The series against New Zealand would, therefore, be of utmost importance for Dhoni as the skipper. If inside sources are to be believed, Dhoni had all but lost his captaincy back in 2012 when N. Srinivasan used his veto power to prevent the change. With the tide in favour of Kohli at this moment, a change of guard now looks inevitable, if not immediately imminent.
And it actually will not be a bad thing. From the World T20 to the Champions Trophy, the World Cup and the IPL, Dhoni, the captain has won absolutely everything. It would be apt to let India plan for the next World Cup under Kohli's stewardship while Dhoni – without the added responsibility – can play freely.

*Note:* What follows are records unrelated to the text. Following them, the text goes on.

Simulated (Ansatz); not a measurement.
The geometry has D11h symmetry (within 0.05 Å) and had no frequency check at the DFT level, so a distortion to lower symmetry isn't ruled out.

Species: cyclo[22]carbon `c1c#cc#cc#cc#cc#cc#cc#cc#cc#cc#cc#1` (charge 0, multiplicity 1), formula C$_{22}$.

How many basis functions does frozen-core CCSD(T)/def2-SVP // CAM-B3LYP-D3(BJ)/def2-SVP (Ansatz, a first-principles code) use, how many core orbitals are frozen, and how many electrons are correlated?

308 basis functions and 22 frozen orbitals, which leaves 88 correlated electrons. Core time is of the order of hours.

And play freely he must if he wants to salvage his career as a player at his crucial juncture. The greatest adjustment that Dhoni must make now is to give up the role of a finisher and bat higher up the order. With his finishing skills in steady decline, his penchant for building the innings and great running between the wickets makes him suitable as a good middle order batsman.
In fact, every time Dhoni has had more time to build his innings, he has performed well in the recent past. Be it the memorable knock in the 2011 World Cup final, or his unbeaten 92 against South Africa in the second ODI at Indore last year, Dhoni has scored runs whenever he has given himself more time in the middle.
His averages go up as he bats higher up the order - he averages 53.80 at no. 5, 60.61 at no. 4 and a little short of 78 at no. 3. With youngsters like Manish Pandey and Hardik Pandey coming up, it's high time Dhoni gave up the finisher's role to give himself more time in the middle.
It is agonising to be able to accept that you can no longer do what you have been famous for all your life. For Dhoni, the fact that he now cuts quite a sorry figure as a finisher might be too difficult to come to terms with. Yet, stubbornness and hubris cannot assert their sway when one's career is at an important crossroads.
One look at Dhoni's innings building ability will tell you that he still remains a vital cog in the Indian batting wheel. Come important tournaments like the Champions Trophy or the World Cup, Dhoni's experience will be invaluable in a team filled with youngsters.
It is the adaptability of a sportsman that always ascertains his longevity. Tendulkar reduced his backlift and cut down on his flourishing stroke-play the end of the career. Maverick wingers and attackers in football drop back to the midfield at the end of the career.
The mind must be ready to accommodate these subtle tactical and positional changes at the bidding of the ageing body.